Sun CTO posits new computing era

The world of computing is currently undergoing another in a series of decade-long phase changes, according to Sun Microsystems Chief Technology Officer Greg Papadopoulos, and the new era of the "network scaled computer" will see Sun bringing new approaches to users' cost-of-ownership problems and leveraging its investment in small, highly dense microprocessor technologies.

Working a white-board with a teacher's enthusiasm, Papadopoulos -- currently a part-time visiting professor at the Massachusetts Institute of Technology as well as a Sun senior vice president -- sketched out for a group of journalists in the Boston area last week a historical perspective on the last four decades of computing. Papadopoulos consigns the "64-bit biggies" of current microprocessor architectures -- Intel Corp.'s Itanium, IBM Corp.'s Power4, and even Sun's own Sparc -- to a legacy approach appropriate for the 1990's computing model of symmetric multiprocessing servers. Rather than these engines, he suggested, the volume component of the current era will be chips with multiple small, high-density microprocessors, that offer higher throughput and are more I/O centric.

Sun already has a stake in this new processing ground, with its July acquisition of Afara Websystems Inc. which had been working on Sparc-compatible chips that focused on IP (Internet protocol) processing. Papadopoulos indicated that fruits of the Afara work will in the future be found at the heart of the network scaled computer model, with the 64-bit processors built into servers and storage components. A major design goal of these processors will be minimal power consumption, or maximizing "MIPS (million instructions per section) per watt," he said.

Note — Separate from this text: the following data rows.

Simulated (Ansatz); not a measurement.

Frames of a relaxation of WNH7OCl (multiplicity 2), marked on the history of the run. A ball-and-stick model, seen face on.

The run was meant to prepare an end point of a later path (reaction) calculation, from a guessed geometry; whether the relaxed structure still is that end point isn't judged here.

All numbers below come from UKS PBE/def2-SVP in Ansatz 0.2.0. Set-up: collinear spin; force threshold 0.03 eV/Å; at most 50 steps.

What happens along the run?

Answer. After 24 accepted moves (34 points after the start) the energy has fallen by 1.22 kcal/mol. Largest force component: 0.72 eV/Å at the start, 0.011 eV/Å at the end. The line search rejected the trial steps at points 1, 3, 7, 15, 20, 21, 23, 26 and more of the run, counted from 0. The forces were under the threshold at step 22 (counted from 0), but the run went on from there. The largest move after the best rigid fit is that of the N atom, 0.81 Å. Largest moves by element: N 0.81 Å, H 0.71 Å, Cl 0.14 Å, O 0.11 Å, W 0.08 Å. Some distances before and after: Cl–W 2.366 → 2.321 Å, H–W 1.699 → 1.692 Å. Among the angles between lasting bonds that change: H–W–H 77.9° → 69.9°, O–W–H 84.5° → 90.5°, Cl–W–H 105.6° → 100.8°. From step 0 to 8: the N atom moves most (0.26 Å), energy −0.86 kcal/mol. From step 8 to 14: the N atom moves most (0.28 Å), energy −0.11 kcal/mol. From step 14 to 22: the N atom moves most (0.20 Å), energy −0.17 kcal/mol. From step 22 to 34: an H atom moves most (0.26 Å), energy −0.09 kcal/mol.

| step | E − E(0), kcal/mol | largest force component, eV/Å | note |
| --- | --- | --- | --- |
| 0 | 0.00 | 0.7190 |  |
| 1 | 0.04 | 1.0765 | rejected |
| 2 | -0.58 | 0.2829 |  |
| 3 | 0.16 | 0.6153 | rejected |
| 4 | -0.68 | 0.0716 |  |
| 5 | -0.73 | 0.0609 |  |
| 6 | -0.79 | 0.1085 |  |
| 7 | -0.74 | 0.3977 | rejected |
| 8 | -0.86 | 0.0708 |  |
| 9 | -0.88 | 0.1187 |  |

Another technology arena that Papadopoulos characterized as "a very interesting space" is that of ad hoc device networks. Here again, Sun has invested in a startup, he said: Connecterra Inc. of Cambridge, Massachusetts. Connecterra professes on its company Web site (www.connecterra.com) to be engaged in creating the "Internet of devices," developing architecture, standards, and software products for IP telemetry and control. Its platform will connect IT infrastructure to devices such as household appliances, electronic equipment, factory machines, gas pumps, office equipment, thermostats, or any device that could contain electronic components.

Connecterra has another strong link to Sun: the startup's senior vice president of products and strategy is Dave Douglas, who was most recently a Sun VP with responsibility for its overall system management strategy and direction, for the core Solaris and server management engineering teams.

Papadopoulos, who is on Connecterra's technical advisory board, said that he sees the next challenge for software developers as writing device applications for a network that extends a company's awareness of what happens to its products well beyond the walls of its enterprise. Companies that in his view already understand the potential of this network of devices include not only those in the transportation business but firms like Johnson Controls, and car manufacturers who see the opportunity for service delivery in automotive telematics.

Viewing the increasingly complex, networked computing environment from an IT manager's perspective, Papadopoulos acknowledged the high cost of ownership confronting user companies and proposed that Sun will solve the problem with technology, not people. With as much as 80 percent of a typical IT budget spent on people operating a company's IT infrastructure, vendors are faced with a choice of solutions to offer users, he said. "You can go after this by going after services," Papadapoulos said, referring to IBM's recent decision to acquire services provider PwC Consulting. Or, a company can decide "I'm going to engineer that out," he said. Sun's focus will be on the latter, and on technologies that forward data center automation, according to Papadopoulos.